Data Engineer III
myworkdayjobs
Job Description
Data Pipeline Development
- Design and build ETL/ELT pipelines to ingest, transform, and load data.
- Use AWS services like Glue, Lambda and Step Functions.
- Schedule and monitor workflows using Step Functions or AWS Glue Workflows.
- Create CI/CD Pipelines based on CloudFormation, Terraform, or CDK.
Data Storage and Management
- Manage structured and unstructured data using services like:
- Amazon S3
- Amazon Glue Catalogue
- Amazon DynamoDB
- Amazon RDS or Aurora
- Amazon Redshift
- Ensure data partitioning, indexing, and lifecycle management.
Data Integration
- Integrate data from multiple sources (APIs, on-prem databases, third-party tools).
- Use AWS Glue, Kinesis, or Kafka for real-time or batch data streaming.
Performance Optimization
- Tune ETL jobs and query performance on Athena or Databricks.
- Optimize storage formats (e.g., Parquet, ORC) for cost and speed.
Security & Compliance
- Implement data encryption, IAM roles, and access policies.
- Ensure compliance with data governance and privacy policies (GDPR).

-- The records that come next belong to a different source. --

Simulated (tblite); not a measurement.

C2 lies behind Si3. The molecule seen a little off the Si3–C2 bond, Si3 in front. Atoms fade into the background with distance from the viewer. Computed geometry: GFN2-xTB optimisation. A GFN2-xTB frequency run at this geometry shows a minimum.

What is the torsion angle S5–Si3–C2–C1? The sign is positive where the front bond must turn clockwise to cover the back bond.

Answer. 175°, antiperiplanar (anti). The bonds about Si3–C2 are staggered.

- Use AWS Lake Formation and IAM for access control and auditing.
Monitoring & Maintenance
- Monitor pipeline health and performance using CloudWatch, CloudTrail, and custom dashboards.
- Set up alerts and logging for failures and anomalies.
Working with Data Scientists, Analysts, and BI teams to understand data needs.
Participate in Agile processes, sprint planning, and retrospectives.